Plastic Sucks! aims to be a middle elementary through middle school primer on plastic and its impact on the environment. In some ways it squarely hits the objective and for some young readers this will be the go-to book that will start their eco-interests. Let’s break down the book and see if it’s the polymer that will bond your young one to learning more about a substance that we use every day.
Let’s start with what those 10 year-old readers will love about the book. Its information is presented in bite sized nuggets. There are colorful graphs, page sized quotes, illustrations that make you think and interviews with people that work in the recycling industry or 501c3s. The content is presented in a very casual manner that reads like a surfer is telling you about how plastic impacts the environment in ways that you might not have thought about.
Plastic Sucks! isn’t preachy or too alarmist. The book realistically presents the problems that plastic presents and offers a couple of valid solutions that young people can implement at various levels in their life. Readers of any age will really like the fact that the book has a European bent to it that allows you to see how countries across the pond have tackled the greater issue of recycling.
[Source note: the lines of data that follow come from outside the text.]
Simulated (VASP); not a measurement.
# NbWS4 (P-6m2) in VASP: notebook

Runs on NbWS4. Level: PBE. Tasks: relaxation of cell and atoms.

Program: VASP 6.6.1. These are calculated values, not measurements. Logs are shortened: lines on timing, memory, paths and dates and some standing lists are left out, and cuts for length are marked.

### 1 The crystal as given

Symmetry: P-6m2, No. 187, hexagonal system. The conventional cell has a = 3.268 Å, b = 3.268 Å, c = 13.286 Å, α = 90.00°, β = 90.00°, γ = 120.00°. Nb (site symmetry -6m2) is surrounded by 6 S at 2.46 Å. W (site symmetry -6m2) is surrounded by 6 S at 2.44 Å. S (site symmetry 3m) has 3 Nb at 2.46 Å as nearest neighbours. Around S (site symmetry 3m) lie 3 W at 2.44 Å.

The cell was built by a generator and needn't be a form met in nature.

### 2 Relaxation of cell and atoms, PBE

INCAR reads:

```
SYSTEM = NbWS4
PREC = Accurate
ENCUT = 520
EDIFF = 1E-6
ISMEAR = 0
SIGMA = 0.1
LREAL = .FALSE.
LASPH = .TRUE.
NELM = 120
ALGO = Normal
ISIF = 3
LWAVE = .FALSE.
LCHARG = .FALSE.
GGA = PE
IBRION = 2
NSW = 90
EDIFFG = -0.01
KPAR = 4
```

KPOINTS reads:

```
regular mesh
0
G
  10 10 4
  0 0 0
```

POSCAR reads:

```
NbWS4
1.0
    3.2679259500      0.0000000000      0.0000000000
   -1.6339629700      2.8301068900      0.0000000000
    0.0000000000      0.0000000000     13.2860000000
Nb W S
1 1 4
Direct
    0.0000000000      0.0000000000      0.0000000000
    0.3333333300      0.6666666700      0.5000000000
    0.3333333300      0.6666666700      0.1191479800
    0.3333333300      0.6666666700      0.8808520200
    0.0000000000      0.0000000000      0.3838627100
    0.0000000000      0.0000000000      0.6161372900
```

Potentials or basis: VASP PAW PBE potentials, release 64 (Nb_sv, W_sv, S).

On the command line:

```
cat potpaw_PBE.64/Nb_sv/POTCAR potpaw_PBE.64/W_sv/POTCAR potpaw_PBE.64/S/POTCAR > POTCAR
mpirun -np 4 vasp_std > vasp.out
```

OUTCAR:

The book shakes up how it displays the content very well. It’s never boring, with an emerald green page and black trash items on one and then a high contrast white and black page opposite it. The interviews that author Dougie Poynter conducts with ecologist are done in a way that 10 year olds will immediately understand.
The questions are just slightly above what they’d actually say and the information is presented at that upper elementary aged level. The more that I read the book the more I can see a parade of like-minded projects for fifth and sixth grade science festivals that revolve around aspects of its content. This is one of those books that knows its narrow age range and doesn’t try to demo out of it. Those readers who are over 13 will probably find its loud colors and massive font too young. However, those who are just slightly younger, who are eco-interested in learning about plastic waste will find that Plastic Sucks! is their jam.